Accumulating Influence: Extending to Fundamental Matrix Estimation¶
Fundamental matrix estimation is converted into a linear regression problem through linearization (de-homogenization using the 8-point algorithm), and then the influence is accumulated through a RANSAC-style hypothesis sampling framework:
- Sample \(T\) minimum subsets (8 corresponding points each) and estimate the hypothesis fundamental matrix \(\mathbf{F}_t\) using the 8-point method.
- Compute the linearized residuals of all data points under \(\mathbf{F}_t\) to serve as input data for 1D point fitting.
- Apply Alg. 1/2 to compute the 1D influence for each hypothesis.
- Accumulate the influence of each hypothesis via logarithmic averaging.
Model estimation stage: Uniformly sample thresholds \(\gamma_h\) over normalized influence, perform least-squares fitting on points with influence \(\le \gamma_h\), and return the model with the largest consensus set.
Key Experimental Results¶
Quantum Simulator Verification (Amazon Braket SV1)¶
- Data \(\mathcal{D} = \{7,5,3,2\}\), \(\epsilon=1\), 20 qubits.
- As the number of iterations \(M\) increases, the approximate influence converges to the true values \(\{0.50, 0.25, 0.25, 0.50\}\).
Real Quantum Hardware Verification (IonQ Aria, 25 Qubits)¶
| Number of Data Points \(N\) | Bit Precision \(C\) | Number of Qubits | Aria Results | SV1 Results | Ground Truth |
|---|---|---|---|---|---|
| 2 | 1 | 9 | 0.50, 0.56 | 0.51, 0.49 | 0.50, 0.50 |
| 3 | 3 | 16 | 0.49, 0.23, 0.53 | 0.50, 0.26, 0.52 | 0.50, 0.25, 0.50 |
| 4 | 3 | 19 | 0.48, 0.39, 0.41, 0.53 | 0.50, 0.25, 0.25, 0.49 | 0.50, 0.25, 0.25, 0.50 |
Small-scale circuits yield good results on real hardware; as the circuit size increases (approaching the 25-qubit limit), errors increase, primarily due to insufficient iterations (\(M=50\)) and the lack of error correction.
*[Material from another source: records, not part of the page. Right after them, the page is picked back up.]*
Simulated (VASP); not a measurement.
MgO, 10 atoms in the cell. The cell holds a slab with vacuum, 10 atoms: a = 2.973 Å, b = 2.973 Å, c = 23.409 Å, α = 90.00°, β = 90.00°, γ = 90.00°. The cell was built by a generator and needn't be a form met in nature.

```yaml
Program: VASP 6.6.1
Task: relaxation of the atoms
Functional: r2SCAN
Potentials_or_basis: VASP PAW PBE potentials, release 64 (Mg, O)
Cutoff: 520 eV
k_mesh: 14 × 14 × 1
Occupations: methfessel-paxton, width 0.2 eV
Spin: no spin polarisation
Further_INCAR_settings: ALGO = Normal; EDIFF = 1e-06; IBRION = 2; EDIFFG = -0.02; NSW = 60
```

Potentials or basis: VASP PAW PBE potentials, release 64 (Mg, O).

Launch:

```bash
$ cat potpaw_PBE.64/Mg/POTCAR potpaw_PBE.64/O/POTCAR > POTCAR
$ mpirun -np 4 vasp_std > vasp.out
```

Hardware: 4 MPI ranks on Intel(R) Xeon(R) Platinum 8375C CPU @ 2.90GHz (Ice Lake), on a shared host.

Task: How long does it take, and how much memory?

Fundamental Matrix Estimation (Influence Accumulation)¶
ROC AUC classification scores on four datasets (TUM, KITTI, T&T, CPC):
| Dataset | RANSAC | Ours (Influence Alg.3) | Chin et al. |
|---|---|---|---|
| TUM | 0.71 | 0.83 | 0.76 |
| KITTI | 0.86 | 0.94 | 0.86 |
| T&T | 0.72 | 0.82 | 0.82 |
| CPC | 0.75 | 0.87 | 0.85 |
Recalls (%) at SGD \(\le 0.05\):
| Dataset | Ours | RANSAC | USAC-openCV |
|---|---|---|---|
| TUM | 62.8 | 60.9 | 54.0 |
| KITTI | 85.4 | 87.0 | 83.8 |
| T&T | 85.1 | 77.6 | 88.1 |
| CPC | 50.3 | 42.0 | 52.5 |
Highlights & Insights¶
- First Demonstration on Real GQC: Achieving quantum robust fitting on IonQ Aria for the first time, turning theoretical potential into physical feasibility.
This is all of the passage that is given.